Subverting the Open Web: Schema.org’s Scheme to Control Structured Data
By Jeff Sayre
When the initial news about Schema.org hit the Twitterverse two weeks ago, a few people asked for my opinion. Being the responsive, diligent, social-media maven that I am–who has close to zero free nanoseconds–I took a pathetically-cursory look at Google’s announcement and at the Schema.org website and quickly tweeted back this less-than-thoughtful response.
Over the next few hours it became clear that some people in the Semantic Web and Open Web Standards world had some initial misgivings about the Schema.org initiative. Although what I had tweeted was accurate–I am a big proponent of structured data on the Web and I believe efforts to make it more mainstream are necessary and historically have usually been worthwhile–I obviously had not done my homework and perhaps had replied too hastily.
Since much has already be said and written about why Schema.org is or is not good for the Web I will not be rehashing those debates (although I have linked to a few resources below that are in line with my views). Instead, I want to focus on the higher-level concepts of the Open Web and Open Web Standards.
Open Web and Open Web Standards
First, it is important to see the differences between these two concepts. To help understand the differences, let’s look at an example. The WordPress Blogging platform is an Open Source project. As such it can squarely be placed in the Open Web camp. Its codebase is freely available for anyone to see, utilize, adapt, and expand upon. The project is also open and very supportive of new people who wish to pitch in and help evolve the platform.
However, neither the WordPress project nor its core codebase can be classified as fitting into the Open Web Standards community. Whereas WordPress utilizes a number of Open Web Standards in its products, the project itself does not create standards for the Web.

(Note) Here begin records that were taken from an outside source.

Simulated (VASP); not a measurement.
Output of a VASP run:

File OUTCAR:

Who then creates standards? On the Web, standards are not promulgated via for-profit corporations (i.e., Google, Microsoft, and Yahoo!). They are also not promulgated by open source projects. Instead they are promulgated through standards bodies, like the World Wide Web Consortium (W3C). Whereas it is true that much of the W3C member base is comprised of people who are representing corporations, there is a big difference between representatives from corporations participating on standards committees and corporations getting together to push their own set of standards.
In my view, this latter point is the big issue with Schema.org. It is an attempt by three large companies, who each have significant influence on the Web, to promulgate their joint vision of how structured data on the Web should be modeled. It is not an effort by a recognized standards body whose focus is clearly to further the Open Web.
How Open is Schema.org?
Just by reading the linked-to announcement by Google in the first paragraph of this article, it is clear that the joint venture has decided to bypass much of the standards work hashed out by various Semantic Web working groups and that they are making a move to control how machine-readable data is structured—at least within their search-engine world. In particular, this paragraph makes a strong statement:
That’s why we’ve come together with other search engines to support a common set of schemas…With schema.org, site owners can improve how their sites appear in search results not only on Google, but on Bing, Yahoo! and potentially other search engines as well in the future
Further on down Google’s announcement, you’ll find this point that should raise concern:
One caveat to watch out for: while it’s OK to use the new schema.org markup or continue to use existing microformats or RDFa markup, you should avoid mixing the formats together on the same web page, as this can confuse our parsers
How should one interpret this language? To me, it sounds like this is what they are saying:
This is how Google, Bing, and Yahoo! prefer and recommend structured data be represented on the Web. In fact, if you use Schema.org’s structured-data format, your content will get preferential treatment (or at least experience unique benefits) in our search results. However, do not mix markup formats as it will confuse our parsers and hurt your page rankings in our search-engine algorithms. It is best if you simply stick with Schema.org’s markup format.
With the power and influence these three search behemoths exert on the success of Web properties, webmasters, designers, and developers might be foolish to ignore this new initiative. More importantly, if they choose to ignore schema.org, for instance by using some other format with which to represent machine-readable data, it could be to the detriment of their clients and projects.
Note: If you read the official documentation on the Schema.org site and the Terms and Conditions section, it becomes clear why observant developers have additional concerns with the trios power play.
By creating a completely new set of markup types, they are in essence subverting the Open Web as only those people associated with Schema.org (select employees of Google, Microsoft, and Yahoo!) have access to alter and add new data model types. Thus, although they claim that their goal is to “continue making the open web richer and more useful,” the Schema.org’s schema is not truly open. How does pushing a currently-closed data schema support the Open Web?
The Best Way to Support the Open Web is by Adopting Existing Standards
With the launch of Schema.org, Google, Microsoft, and Yahoo! are thumbing their collective noses at not only the Open Web but also the Open Web Standards community. There have been literally tens of thousands of hours over the past decade volunteered by hundreds of people across the globe to develop a myriad of Open Web Standards—standards that have helped Google, Microsoft, and Yahoo! become successful at what they do. With respect to this issue, prodigious efforts and solid progress have been made at developing Open Web Standards for structured data.
If Google, Microsoft, and Yahoo! truly wish to make the “open web richer and more useful,” they should adopt, support, promote, and help evolve existing Open Web Standards for the representation of machine-readable data. That would be in keeping with the true spirit of the Open Web.